PLZEN, Czech Republic - It's a lovely May afternoon, bright and hot. The sun beats down on Plzen's Republic Square, showing off to fine effect the 16th-century Town Hall - the rooftop gables, the intricate Renaissance graffiti, the Nazi flag.
It's a disconcerting sight, even after the double-take recognition that the swastika hanging from an upstairs window and the portrait of Adolf Hitler over the door were placed there by patriotic residents. Today is the second day of Plzen's annual Slavnosti Svobody (Festival of Freedom) marking the anniversary of the city's liberation by U.S. troops in May 1945, and the activities include a staging of a battle for the building.
Before hundreds watching from a cordoned-off area between Town Hall and the gothic Church of St. Bartholomew, "soldiers" in GI dress pull up in jeeps and exchange noisy volleys of blank ammunition with their German-uniformed counterparts. The Yanks enter; moments later, the swastika flag is pulled in and replaced by the Czech tricolor and the Stars and Stripes.

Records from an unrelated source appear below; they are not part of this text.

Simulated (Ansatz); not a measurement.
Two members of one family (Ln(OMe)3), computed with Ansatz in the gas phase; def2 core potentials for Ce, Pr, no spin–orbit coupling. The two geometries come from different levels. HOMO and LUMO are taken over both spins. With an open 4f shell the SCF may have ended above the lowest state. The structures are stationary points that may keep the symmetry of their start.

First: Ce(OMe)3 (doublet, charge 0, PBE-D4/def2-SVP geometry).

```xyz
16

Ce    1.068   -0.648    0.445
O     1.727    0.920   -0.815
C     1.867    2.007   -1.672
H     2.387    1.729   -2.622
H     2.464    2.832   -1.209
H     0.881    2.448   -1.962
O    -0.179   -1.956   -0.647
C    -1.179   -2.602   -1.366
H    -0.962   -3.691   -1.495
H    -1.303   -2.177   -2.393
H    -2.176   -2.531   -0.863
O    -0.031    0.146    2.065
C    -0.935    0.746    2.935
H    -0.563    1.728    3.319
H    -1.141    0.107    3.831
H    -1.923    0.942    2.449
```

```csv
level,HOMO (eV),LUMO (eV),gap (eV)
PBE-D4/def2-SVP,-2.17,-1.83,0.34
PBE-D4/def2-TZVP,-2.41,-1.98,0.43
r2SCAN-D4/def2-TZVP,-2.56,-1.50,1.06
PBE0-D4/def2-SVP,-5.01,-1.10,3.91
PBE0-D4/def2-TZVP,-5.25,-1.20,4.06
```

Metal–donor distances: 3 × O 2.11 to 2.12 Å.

"Dobry, dobre," murmurs an onlooker. "Good, very good."
The Festival of Freedom began as a spontaneous celebration in May 1990, six months after the fall of the Communist-run government, which had actively played down any U.S. role in the liberation of then-Czechoslovakia.
"People were singing and dancing in the street and in the parks all night," recalls Mila Raboch, who works with the city, coordinating activities for what has become an organized, multiday festival of parades, presentations and concerts of mainly American music.
This year's is the first to include the fictional battle for Town Hall. It is also being held in the immediate aftermath of another U.S. "liberation," albeit one freighted with ambiguity and political baggage. Polls show Czechs overwhelmingly opposed the U.S.-led war in Iraq, but Plzen in May is not the place to come for a critique of U.S. foreign policy. Events in the Middle East have done nothing to dampen this city's sentimental embrace of the U.S. military, and it's on full display on this sunny Sunday, the second and main day of the festival.
Scores of people are in uniform, from bulky middle-age men in full dress to toddlers in fatigues. The "Convoy of Remembrance," a parade of 65 period military vehicles, passes twice around the square to cheers and waves, en route to other western Czech towns freed by U.S. forces. People jockey to have their picture taken with Eric Petersen, an 83-year-old American veteran of the Plzen operation who has returned to ride with the convoy. The troops who rolled into Baghdad should have it so good in 58 years.
Rudolf Wabnegger believes they will, and a lot sooner.
"It will be much earlier," says Wabnegger, of nearby Kozolupy. Hoisting a full-size U.S. flag over his shoulder, the 32-year-old father of two predicts that in decades to come, Iraqis will hold similar celebrations: "They will be grateful to the Americans who did such a thing."
This 700-year-old city of 165,000, best known as the birthplace of pilsener beer, also marks the farthest advance of U.S. troops into the former Czechoslovakia. Arriving May 6, 1945, under the command of Gen. George S. Patton, the U.S. forces were ordered to halt so that Prague, less than 50 miles away, could be taken by the Soviet army, as agreed by the Allied powers.
Because of that history - and, perhaps, because of how it was stifled during the 40 years of Communist rule - there is a sizable subculture of U.S. military camp followers, collectors and amateur historians who frequently dress the part, in the Czech Republic. The Club of Military History-Plzen, which organized the Town Hall firefight, includes 50 members in three "regiments," said Ivan Rollinger, a captain in the club's 38th Infantry.
Though they're not part of any organized outfit, Martin Rokos and his friend Libor Stastny have come from Prague for the celebration clad head to toe in olive drab, spot-on in every detail (save for tall plastic cups of Pilsner Urquell). Stastny has a regulation L-shape flashlight hooked to his uniform, Rokos a holstered (and presumably unloaded) gun slung at his waist.
"It's our hobby. We collect these items," says Rokos, 27. Since the war in Iraq, he says, people "look differently at us" when he and Stastny wear their uniforms in public. "The perception [of the U.S. military] is more negative now."
No such change in feeling is evident among the revelers here, whether clad in camouflage or wearing civilian clothes and pushing strollers. "This is an event that must be remembered" regardless of current events, says Vladimira Rosendorfova, 32, after her 10-month-old son, Jindrich, gets some face time with Petersen. "It was denied for such a long time, people are eager to celebrate in this way."
"This was the way it was," says Milan Jisa, 55, a member of the Club of Military History. "Now the policy of the United States might be a bit different, but it doesn't matter in relation to this event."